How did Alex Higgins ever make it to 60?
There must have been times in his turbulent life, in which controversy, aggro and unrest have been constant bedfellows, when reaching 50 or even 40 looked unlikely.
But Higgins, who celebrates his 60th birthday today, has always been a survivor.
What an extraordinary character. He’s one of those people about which everything that has been said is probably true, or not far off, even that that contradicts the other stuff.
Higgins’s life has been well documented, not least in his own recent autobiography, ‘From the Eye of the Hurricane.’

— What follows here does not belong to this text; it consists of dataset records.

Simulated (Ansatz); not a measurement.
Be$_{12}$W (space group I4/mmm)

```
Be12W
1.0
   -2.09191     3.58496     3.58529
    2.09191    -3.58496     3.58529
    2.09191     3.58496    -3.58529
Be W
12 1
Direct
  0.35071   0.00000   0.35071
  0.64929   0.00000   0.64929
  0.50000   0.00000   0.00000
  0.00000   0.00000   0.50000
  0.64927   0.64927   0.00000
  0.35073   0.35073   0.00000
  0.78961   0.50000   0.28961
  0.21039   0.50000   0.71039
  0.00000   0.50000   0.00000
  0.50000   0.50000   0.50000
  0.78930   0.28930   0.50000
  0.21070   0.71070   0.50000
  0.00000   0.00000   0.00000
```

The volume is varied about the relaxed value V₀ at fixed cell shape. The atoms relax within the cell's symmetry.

Nobody should doubt the remarkable reaction to his emergence in the early 1970s and the way it transformed the sport from a pastime which demanded very little television coverage to a major frontline TV sport that, for a while in the 1980s, beat every other sport, including football, in the ratings in Britain.
All good stories need heroes and villains. Higgins was the villain in snooker’s rise to prominence.
Blessed with incredible natural talent, he had – indeed still has – a self destructive personality.
He has done things I would never defend, both in the sport and out in the world.
I would doubt anyone could dispute the year’s ban he was given for a catalogue of disciplinary offences during the 1989/90 season, which included threatening to have Dennis Taylor shot and punching – without any provocation – the press officer at the World Championship.
This ban ultimately precipitated the end of his professional career.
Higgins deserves little sympathy for this but it is also true that he has been sinned against.
At the height of snooker’s popularity, he was public property and newspapers were keen to exploit his reputation as a bad boy, sometimes with stories that had little basis in fact.
Hangers on and those looking for trouble or easy headlines got their claws into him.
But many have also tried to help him and been rebuffed because, ultimately, Higgins is a one off and will go to the grave doing things his own way.
He’ll be remembered for all of this but also for his snooker, which was, at times, spellbinding.
His 69 clearance to level his 1982 World Championship semi-final with Jimmy White is widely regarded as the best break ever because of the circumstances and dramatic way it was compiled.
And Higgins’s emotional capture of the title a few days later, tearfully beckoning his wife and baby daughter on to the Crucible stage, is one of snooker’s most iconic moments.
And that’s why – despite everything – the sport is lucky to have had the Hurricane.
Because, like him or loathe him – and it’s possible to do both at the same time – Alex Higgins is the most exciting thing that’s ever been seen on a snooker table.
A force of nature unpredictable, uncontrollable and, it would seem, unstoppable.